The United States Seizes the Moment and Ramp Up Energy Resource Exports to Record Levels
The United States has capitalized on the conflict in the Middle East by significantly increasing its exports of oil, petroleum products, and LNG. They are taking market share from OPEC, their main competitor in the global oil market, while simultaneously injecting even more American LNG into the market. This strategy is allowing local companies to generate additional billions in revenue. But how long will this success last?
U.S. oil exports have reached an all-time high of 12.9 million barrels per day, with over 60% of this figure comprising refined petroleum products (as of early April). Maritime exports in April are projected to reach a record 9.6 million barrels per day, while supplies to Asia are expected to nearly double compared to pre-war levels—reaching 2.5 million barrels per day, according to analytics firm Kpler. American companies are profiting handsomely from this scenario, noting both rising prices and higher export volumes. The value of crude oil and petroleum product exports has surged by $32 billion compared to pre-war figures, boosting corporate profits and tax revenues, as calculated by ROI.
LNG shipments have also risen sharply. In March, exports hit an all-time high. According to Kpler, the combined exports of oil and LNG from the U.S. to Asia in March and April have grown by approximately 30% compared to the same period last year.
The increase in the U.S. share of the oil market is tied to situational factors, while the growth in LNG exports is attributed to structural elements, says Sergey Tereshkin, CEO of Open Oil Market.
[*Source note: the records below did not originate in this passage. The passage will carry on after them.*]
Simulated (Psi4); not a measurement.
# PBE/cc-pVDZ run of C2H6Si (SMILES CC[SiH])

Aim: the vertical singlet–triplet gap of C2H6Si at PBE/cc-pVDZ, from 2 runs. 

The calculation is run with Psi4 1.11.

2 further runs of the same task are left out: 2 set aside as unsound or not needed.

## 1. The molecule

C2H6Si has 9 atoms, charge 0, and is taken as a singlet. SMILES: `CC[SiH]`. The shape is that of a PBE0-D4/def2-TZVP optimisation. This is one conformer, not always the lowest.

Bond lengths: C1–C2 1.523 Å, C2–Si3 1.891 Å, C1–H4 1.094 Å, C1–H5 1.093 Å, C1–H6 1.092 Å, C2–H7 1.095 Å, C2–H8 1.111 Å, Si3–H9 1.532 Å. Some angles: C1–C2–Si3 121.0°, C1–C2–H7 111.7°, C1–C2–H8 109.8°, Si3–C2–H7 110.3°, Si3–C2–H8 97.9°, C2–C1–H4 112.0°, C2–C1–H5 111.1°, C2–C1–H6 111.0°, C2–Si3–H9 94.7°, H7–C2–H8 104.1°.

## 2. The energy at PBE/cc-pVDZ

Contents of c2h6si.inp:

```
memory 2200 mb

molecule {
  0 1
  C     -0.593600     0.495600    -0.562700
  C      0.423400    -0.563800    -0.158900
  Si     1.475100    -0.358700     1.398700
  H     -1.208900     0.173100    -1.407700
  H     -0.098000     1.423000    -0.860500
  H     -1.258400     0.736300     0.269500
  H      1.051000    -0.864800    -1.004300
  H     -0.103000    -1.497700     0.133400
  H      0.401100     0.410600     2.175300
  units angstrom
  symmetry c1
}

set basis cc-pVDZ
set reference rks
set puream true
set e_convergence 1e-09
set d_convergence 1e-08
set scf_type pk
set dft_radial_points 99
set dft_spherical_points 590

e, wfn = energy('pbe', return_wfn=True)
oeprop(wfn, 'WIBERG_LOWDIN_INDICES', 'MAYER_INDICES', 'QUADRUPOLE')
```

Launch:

“The rise in LNG exports from the U.S. is a result of the commissioning of new capacities. Just a few days ago, the Golden Pass facility completed its first export shipment, marking the tenth liquefied natural gas production site in the United States. By 2025, LNG exports from the U.S. will increase to 154 billion cubic meters from 122 billion cubic meters in 2024. This year, the export volume is expected to reach even higher levels, driven by increasing demand in external markets,” Tereshkin notes.
"Americans have indeed ramped up their LNG production. They have maximized the capacity of existing plants and brought new facilities online. Furthermore, with the heating season concluded in the domestic market and current consumption decreasing, they redirected the freed-up volumes for export,” says Igor Yushkov, an expert at the National Energy Security Fund (NESF) and Financial University under the Government of the Russian Federation.
However, the U.S. has not increased its own oil production significantly. So how has export grown? “This occurred because they increased imports of one type of oil while ramping up exports of another, along with petroleum products. The U.S. is importing medium-sulfur and relatively heavy oil, while exporting light crude and products derived from heavy oil. They are importing more from Canada and Mexico and exporting by sea to those countries that previously received Middle Eastern oil, which is now unavailable,” explains Igor Yushkov.
On one hand, private oil companies in the U.S. are reaping additional profits in the current situation. On the other hand, this creates challenges for American consumers and, overall, the U.S. economy, as domestic prices for fuel are rising in order to retain fuel within the country.
In contrast to the gas market, companies in the oil market have a choice regarding where to deliver their products—either to the domestic or international market—and this is the primary issue for the current U.S. administration.
says Yushkov.
While the U.S. share of the global market is growing, OPEC's share is declining. According to the IEA, in March 2026, oil production in Saudi Arabia dropped by 3.15 million barrels per day compared to the previous month; the UAE saw a reduction of 1.27 million barrels per day, Kuwait faced a decrease of 1.35 million, and Iraq experienced a decline of exactly 3 million. The cumulative volume of these cuts is comparable to Russia's production of 8.96 million barrels per day in March 2026, notes Tereshkin.
Furthermore, prior to the blockade of the Strait of Hormuz, OPEC+ began raising production quotas by nearly 2.9 million barrels per day to reclaim its positions in the global market. Many OPEC+ members were dissatisfied that they had been forced to curtail production, allowing competitors, including the U.S. and Guyana, to increase their output.
Now, of course, the situation is different.
“Due to the blockade of the Strait of Hormuz, the oil flow from classic OPEC nations—Iraq, Saudi Arabia, UAE, plus Iran—has diminished, and their market share has indeed contracted, not due to evolutionary changes but simply because their oil cannot effectively reach the global market.
However, when the Strait of Hormuz reopens, we will see OPEC+ resumes its efforts to increase quotas,” concludes Yushkov.
The fact is that Asian countries do not fully favor light American oil. Asian refineries are designed to process denser and sulfur-rich Middle Eastern oil, not lighter American grades. While the plants can utilize light oil, the process becomes less efficient and profitable. Therefore, once the conflict is resolved, everything will revert to the way it was. The joy of American oil producers will be short-lived.